What is the Mastercard Chargeback Threshold?

Are you keeping track of your monthly chargeback filings? The relationship between total monthly transactions and monthly chargebacks is called your “chargeback ratio,” or alternately, your “chargeback rate.”

Of course, your chargeback rate isn’t simply a matter of curiosity. Both Visa and Mastercard impose strict limits on the number of chargebacks a merchant can receive each month. Violating these standards could have serious consequences; anything from higher fees to cancelation of your merchant account.

MASTERCARD CHARGEBACK THRESHOLDS: EXPLAINED

Of course, you don’t have one single, comprehensive chargeback rate; instead, you have a different chargeback-to-transaction ratio for each card brand you accept. Further complicating matters is the fact that Visa and Mastercard both have different methodologies for calculating your chargeback rate on their networks.

To calculate your Mastercard chargeback rate, simply divide your total number of chargebacks in the most recent month by your total number of transactions conducted in the previous month. For instance, if you experience 50 chargebacks in June, against a total of 10,000 transactions in May, you’d arrive at a chargeback rate of 0.5% of overall sales.

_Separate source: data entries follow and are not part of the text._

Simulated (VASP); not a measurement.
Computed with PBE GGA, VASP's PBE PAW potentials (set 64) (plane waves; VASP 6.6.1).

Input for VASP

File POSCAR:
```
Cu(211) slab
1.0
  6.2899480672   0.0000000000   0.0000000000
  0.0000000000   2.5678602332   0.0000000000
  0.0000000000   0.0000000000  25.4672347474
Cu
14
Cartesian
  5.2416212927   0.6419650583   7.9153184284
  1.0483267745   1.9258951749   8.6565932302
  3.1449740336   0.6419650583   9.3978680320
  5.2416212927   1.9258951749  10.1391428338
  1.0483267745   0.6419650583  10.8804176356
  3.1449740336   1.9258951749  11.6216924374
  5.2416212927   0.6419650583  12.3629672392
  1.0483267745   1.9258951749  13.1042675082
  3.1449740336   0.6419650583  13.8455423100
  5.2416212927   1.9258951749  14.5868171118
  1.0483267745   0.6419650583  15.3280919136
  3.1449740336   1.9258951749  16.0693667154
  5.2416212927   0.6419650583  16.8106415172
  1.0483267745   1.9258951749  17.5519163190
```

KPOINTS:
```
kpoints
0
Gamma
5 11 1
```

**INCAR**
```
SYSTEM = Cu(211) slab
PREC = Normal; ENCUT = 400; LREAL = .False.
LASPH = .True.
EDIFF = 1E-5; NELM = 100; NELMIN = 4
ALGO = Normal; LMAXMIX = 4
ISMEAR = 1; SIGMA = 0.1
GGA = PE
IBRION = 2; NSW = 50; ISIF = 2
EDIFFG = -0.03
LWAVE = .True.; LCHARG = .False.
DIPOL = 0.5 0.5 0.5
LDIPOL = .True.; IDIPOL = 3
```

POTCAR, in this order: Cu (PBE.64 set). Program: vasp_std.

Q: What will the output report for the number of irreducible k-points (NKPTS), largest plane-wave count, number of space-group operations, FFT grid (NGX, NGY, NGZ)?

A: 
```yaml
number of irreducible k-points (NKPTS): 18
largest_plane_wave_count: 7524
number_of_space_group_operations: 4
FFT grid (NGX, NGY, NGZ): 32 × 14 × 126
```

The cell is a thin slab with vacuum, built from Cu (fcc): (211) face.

The purpose of monitoring your chargeback ratio is not simply for your own recordkeeping. Mastercard’s chargeback threshold sets a hard limit on the number of Mastercard chargebacks you’re allowed to receive each month. The company sets a standard chargeback threshold of 1% of monthly transactions and 100 chargebacks per month.

If a merchant exceeds these standards, they will be classified as a Chargeback-Monitored Merchant (CMM). Mastercard doesn’t require any assessments or fees for CMM merchants. The designation serves only to highlight merchants who are in danger of developing a problem with excessive chargebacks.

If, however, the merchant’s Mastercard chargeback ratio surpasses 1.5% of monthly transactions and 100 chargebacks per month, they will be classified as an Excessive Chargeback Merchant (ECM).

DIFFERENCES BETWEEN MASTERCARD CMM & ECM PROGRAMS

The Chargeback-Monitored Merchant designation is intended to give merchants a “head’s up.” If you’re close to violating chargeback thresholds, the CMM designation signals to your bank that you need help addressing the matter before it devolves further.

The Excessive Chargeback Merchant program, on the other hand, is imposed by Mastercard on merchants who already have a problem with excessive chargebacks. The intent is to help merchants develop a chargeback mitigation strategy and get their chargebacks under control.

Once entered in the ECM program, you are considered “noncompliant” with Mastercard chargeback regulations. In response, Mastercard will assess regular fees every month you remain in noncompliance. You are also required to develop an action plan to minimize your risk going forward. Your merchant acquirer will provide monthly documentation to Mastercard to verify that steps are underway to mitigate chargebacks.

You may exit the ECM program after maintaining a Mastercard chargeback ratio below 1.5% for two consecutive months. If, however, the problem remains unsolved after six months in the ECM program, you will move from ECM Tier 1 to ECM Tier 2. At the second tier (also a six-month period), you incur significantly higher monthly fees to incentivize compliance.

CONSEQUENCES OF VIOLATING MASTERCARD THRESHOLDS

If you’re unable to control chargebacks even after participating in the ECM, Mastercard will begin charging your acquirer a monthly noncompliance fee. This will likely result in the acquirer judging you to be too risky, and canceling your account. If this happens, the acquirer will most likely add you to the MATCH (Member Alert to Control High-Risk Merchants) List.

Merchants on the MATCH List are unable to find a standard merchant account with any other parties. You could be left unable to accept card payments without a merchant processor account. This often spells “doom” for a business.

Remember: while merchants ultimately endure the cost of chargebacks, they’re not the only party held accountable. When chargebacks occur, all relevant funds are first withdrawn from your acquirer. The acquirer covers these costs, then in turn, withdraws them from your account to cover their losses.

If you represent a risk to your acquirer, the bank won’t hesitate to cut your loose. That’s why it’s so important to pay attention to your chargeback-to-transaction ratio and do whatever you can to manage disputes.